Straddling Continents and Cultures in Istanbul

Istanbul is quite the unique city. It strategically sits on the Bosphorus Strait, one of the world’s busiest trade routes, that connects the Black Sea to the Sea of Marmara and ultimately the Mediterranean. The city also straddles two continents: Europe and Asia. It’s unparalleled location gives it a unique blending of Eastern and Western culture mixed in with over 2,500 years of history.

The Hagia Sofia

The Blue Mosque

Istanbul’s main historic and religious sights date back to Roman, Byzantine, and Ottoman periods. Two of the most famous religious buildings in the city lie directly across from one another at Sultanahmet Square: The Hagia Sofia and the Blue Mosque.

The Hagia Sofia was originally built as a Greek Orthodox cathedral in 537.  It served as a church until it was converted into a mosque when Constantinople was taken over by the Ottomans in 1453. Since 1929, however, the building no longer holds services and is considered a museum.

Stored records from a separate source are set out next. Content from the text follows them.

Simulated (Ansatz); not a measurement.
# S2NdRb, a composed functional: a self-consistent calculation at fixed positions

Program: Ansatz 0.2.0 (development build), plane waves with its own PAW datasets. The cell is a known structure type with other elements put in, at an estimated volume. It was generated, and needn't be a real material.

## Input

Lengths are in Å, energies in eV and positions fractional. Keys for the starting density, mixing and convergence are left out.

The Blue Mosque was built much later between 1609-1616.  Its official name is the Sultanahmet Mosque but is commonly referred to as the Blue Mosque due to the blue titles that adorn the interior.

The interior of the Hagia Sofia

Mosaics and stone tiles lining the walls of the Hagia Sofia

Based on timing, we chose to only visit the inside of the Hagia Sofia. The interior of the Hagia Sofia is beautifully decorated with incredibly detailed mosaics, large stone titles, and marble pillars. The decorations within have changed and evolved over the many centuries since its initial construction.

The detail and color of the mosaics were incredible

A mosaic of a Hexapterygon or six-winged angel

Crosses that were painted over with Islamic art.

The interior of the dome

We noticed these fliers placed on the interior walls and instantly recognized them as lidar survey markers. Way cool!

Some of the painted(left one) and real(right two) stone tiles lining the walls inside.

Artwork adorning the Hagia Sophia – interestingly, the stone on the far left depicts dolphins and tridents – both relating to worship of the sea god Poseidon/Neptune, which pre-date Christianity.

Immense scaffolding being used to do restoration work on the interior

Egyptian Spice Bazaar

After the Hagia Sofia, we headed to the two famous bazaars in the city: the Egyptian Spice Bazaar and the Grand Bazaar. The Spice Bazaar was an explosion of color and smells. Here vividly colored spices are displayed alongside Turkish delight, nuts, and every kind of dried fruit imaginable. Built in 1660, the bazaar was and still is the center for spice trade in Istanbul.

One of the many streets in the Grand Bazaar

The Grand Bazaar is HUGE. It spans 61 covered streets and contains over 3,000 shops. The core of the Bazaar was constructed in 1455 and continued to expand until the 17th century. The Bazaar can be like a maze, trapping visitors for hours as they wind their way through shops selling leather, jewelry, metal work, spices, and carpets.

Views from the Bosphorus Straight

Near the Spice Market is Topkapi Palace, the home of the Ottoman sultans from 1465–1856. The Palace lies on the shores of the Bosphorus and at one point housed over 4,000 people. Thick, tall walls surround four large courtyards and numerous buildings.

One of the views of the Bosphorus from Topkapi Palace

Architectural details around Topkapi Palace

Dome interior at Topkapi Palace

Kaleidoscope of Islamic tiles from Topkapi Palace

From Istanbul we flew to Nevşehir and the Anatolian plains to visit Cappadocia, a region of unwordly beauty and fascinating geology. Bring on the adventure!